Question

Let P(x, y) be a propositional function. If Vy3x P(x,y) is true, does it necessarily follow that 3x Vy P(x,y) is true? Justify your answer or give a counter-example.

Answer 1

It's not true.

When you say "for all y there exists x such that.." you're saying that x depends on y. In other words, you're saying that you choose any value for y, and then you choose an adequate value for x.

On the other hand, claiming that "there exists x such that, for all y's, ...", you're talking about the existence of a universal value for x, which is "good" for every possible value of y.

Think of this as a role play:

$\forall y \exists x: P(x,y)$

means that your friend picks a value for y, and you answer choosing a value for x accordingly.

On the other hand,

$\exists x:\ \forall y P(x,y)$

means that you can pick a value for x that will make you "win" no matter which y-value your friend chooses.

For the counter example: let P(x,y) be "x is the double of y".
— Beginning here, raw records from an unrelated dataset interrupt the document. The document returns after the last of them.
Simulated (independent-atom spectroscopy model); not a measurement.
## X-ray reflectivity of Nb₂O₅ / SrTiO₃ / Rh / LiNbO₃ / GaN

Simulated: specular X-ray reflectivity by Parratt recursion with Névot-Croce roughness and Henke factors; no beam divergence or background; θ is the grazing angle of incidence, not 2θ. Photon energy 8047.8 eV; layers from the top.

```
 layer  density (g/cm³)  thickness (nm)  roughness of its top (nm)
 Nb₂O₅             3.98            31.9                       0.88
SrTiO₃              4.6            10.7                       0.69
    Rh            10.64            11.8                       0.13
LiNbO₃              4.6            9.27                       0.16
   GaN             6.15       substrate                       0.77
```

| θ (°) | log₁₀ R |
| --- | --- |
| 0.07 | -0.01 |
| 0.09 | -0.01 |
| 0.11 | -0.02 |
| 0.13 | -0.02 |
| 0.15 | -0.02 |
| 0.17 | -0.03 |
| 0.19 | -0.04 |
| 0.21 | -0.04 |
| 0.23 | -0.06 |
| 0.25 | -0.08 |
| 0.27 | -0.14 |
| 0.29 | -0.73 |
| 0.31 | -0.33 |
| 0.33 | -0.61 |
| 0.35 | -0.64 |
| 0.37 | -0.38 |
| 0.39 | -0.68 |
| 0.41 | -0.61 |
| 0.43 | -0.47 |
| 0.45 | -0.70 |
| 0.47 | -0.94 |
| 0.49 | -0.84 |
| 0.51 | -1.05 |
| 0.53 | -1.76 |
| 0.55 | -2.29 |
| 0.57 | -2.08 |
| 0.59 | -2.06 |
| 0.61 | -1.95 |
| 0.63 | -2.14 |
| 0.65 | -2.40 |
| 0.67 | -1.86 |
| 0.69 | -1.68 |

It is true that $\forall y \exists x: P(x,y)$

for every number y your friends chooses, you pick its double: your friend chooses y=4 and you pick x=8, your friend chooses y=-5 and you pick -10, and so on.

But it is not true that you can pick a unique value for x, and that it will be the double of whatever number your friend will pick: if you choose x=6 you will win only if your friend chooses y=3, in all the other cases you will lose.